Open
Description
Prerequisites
Please answer the following questions for yourself before submitting an issue.
- I am using the latest TensorFlow Model Garden release and TensorFlow 2.
- I am reporting the issue to the correct repository. (Model Garden official or research directory)
- I checked to make sure that this issue has not been filed already.
1. The entire URL of the file you are using
2. Describe the bug
- Apache Beam Pipeline cannot maximize the number of workers to increase parallelism for preprocessing in Google Cloud
- I put the object storage and compute engine in the same region.
- I use "gsutil perfdiag -n 10 -s 100M -c 1 gs://my_storage" to test the throughput of Google Cloud Storage, 876 Mbit/s for writing, 1.56 Gbit/s for reading.
- When I try to generate vocabulary and run "python criteo_preprocess.py --input_path "${STORAGE_BUCKET}/criteo_sharded/training/*" --output_path "${STORAGE_BUCKET}/criteo_out/" --temp_dir "${STORAGE_BUCKET}/criteo_vocab/" --vocab_gen_mode --runner DataflowRunner --max_vocab_size 5000 --project ${PROJECT} --region ${REGION}", it turns out to be very slow. It takes 30mins when the size of input dataset is 11GB.
- I use htop and find that there are three processes of this python command. The utilization of all cores are nearly 0 and only 1 thread is actively running.
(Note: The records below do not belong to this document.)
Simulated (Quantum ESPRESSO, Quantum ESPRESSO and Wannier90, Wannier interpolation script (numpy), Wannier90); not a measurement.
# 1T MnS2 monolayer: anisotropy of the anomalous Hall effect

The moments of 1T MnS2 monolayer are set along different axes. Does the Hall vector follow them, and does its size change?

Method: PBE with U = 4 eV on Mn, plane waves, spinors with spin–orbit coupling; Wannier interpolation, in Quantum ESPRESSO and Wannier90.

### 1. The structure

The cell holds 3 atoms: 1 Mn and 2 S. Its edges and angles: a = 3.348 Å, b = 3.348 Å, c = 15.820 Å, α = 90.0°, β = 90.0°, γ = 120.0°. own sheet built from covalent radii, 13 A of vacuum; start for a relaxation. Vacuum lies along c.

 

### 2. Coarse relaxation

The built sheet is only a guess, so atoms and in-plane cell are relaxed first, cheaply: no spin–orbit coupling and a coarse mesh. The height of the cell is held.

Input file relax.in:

- I also use shard_rebalancer.py to partition the input dataset to be 64 or 1024. There is no improvement.
3. Steps to reproduce
- Input dataset: Training text of Criteo Kaggle, about 11GB. I upload it as Google Cloud Storage in europe-west1. https://www.kaggle.com/datasets/mrkmakr/criteo-dataset?resource=download
- Compute Engine c2d-highcpu-32 in europe-west1-b
- Specify STORAGE_BUCKET, PROJECT, REGION
- Run the python command above.
4. Expected behavior
- Apache Beam Pipeline can maximize the number of running workers
6. System information
- OS Platform and Distribution : Linux 6.1.0-18-cloud-amd64 x86_64
- TensorFlow installed from (source or binary): setup.py
- TensorFlow version: 2.15.0
- Python version: 3.9.2